KABUL, Afghanistan (AP) — Afghanistan's attorney general has barred a New York Times correspondent from leaving the country because of a story in which he reported that a group of officials were considering seizing power because of the impasse over who won the recent presidential election, a spokesman said Tuesday.
Basir Azizi, a spokesman for the attorney general, said Matthew Rosenberg's Aug. 18 story was "against the law and national interests of Afghanistan." Azizi said Rosenberg was asked to come to the attorney general's office on Wednesday with his lawyer.
The head of the Kabul International Airport confirmed the attorney general sent a letter saying Rosenberg couldn't leave the country. "We are implementing that order," Agh Nawaz Ahaqyar said.

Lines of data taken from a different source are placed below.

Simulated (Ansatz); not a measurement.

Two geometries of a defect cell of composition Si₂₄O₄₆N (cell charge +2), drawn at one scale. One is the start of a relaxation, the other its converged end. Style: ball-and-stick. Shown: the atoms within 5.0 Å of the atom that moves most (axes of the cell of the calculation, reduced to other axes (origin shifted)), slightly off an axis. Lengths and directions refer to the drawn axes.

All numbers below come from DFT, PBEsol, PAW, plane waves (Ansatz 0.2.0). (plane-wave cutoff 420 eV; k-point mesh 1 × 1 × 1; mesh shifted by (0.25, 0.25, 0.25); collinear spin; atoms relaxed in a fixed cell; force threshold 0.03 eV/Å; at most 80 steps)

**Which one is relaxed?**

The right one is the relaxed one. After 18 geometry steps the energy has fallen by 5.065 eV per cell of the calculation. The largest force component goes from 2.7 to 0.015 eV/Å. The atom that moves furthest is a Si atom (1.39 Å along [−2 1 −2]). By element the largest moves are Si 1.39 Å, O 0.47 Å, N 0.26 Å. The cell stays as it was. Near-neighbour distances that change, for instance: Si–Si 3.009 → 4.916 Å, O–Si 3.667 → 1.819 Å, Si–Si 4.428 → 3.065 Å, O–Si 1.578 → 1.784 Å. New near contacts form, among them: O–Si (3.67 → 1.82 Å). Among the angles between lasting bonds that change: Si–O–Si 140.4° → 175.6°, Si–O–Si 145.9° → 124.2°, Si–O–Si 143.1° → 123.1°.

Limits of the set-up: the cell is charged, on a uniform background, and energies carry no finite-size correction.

Afghanistan held presidential elections on April 6 to elect a successor to Hamid Karzai. A runoff followed on June 14 between former Foreign Minister Abdullah Abdullah and former Finance Minister Ashraf Ghani Ahmadzai. Abdullah had received the most votes in the first round but failed to clear the 50 percent barrier needed to win outright. Preliminary results indicated that Ahmadzai was ahead in the runoff but both men claimed fraud. The results are now being audited.
The crisis has tested Afghanistan's fragile democracy and threatened to incite violence at a time when the country is struggling with a rising insurgency and a troubled economy.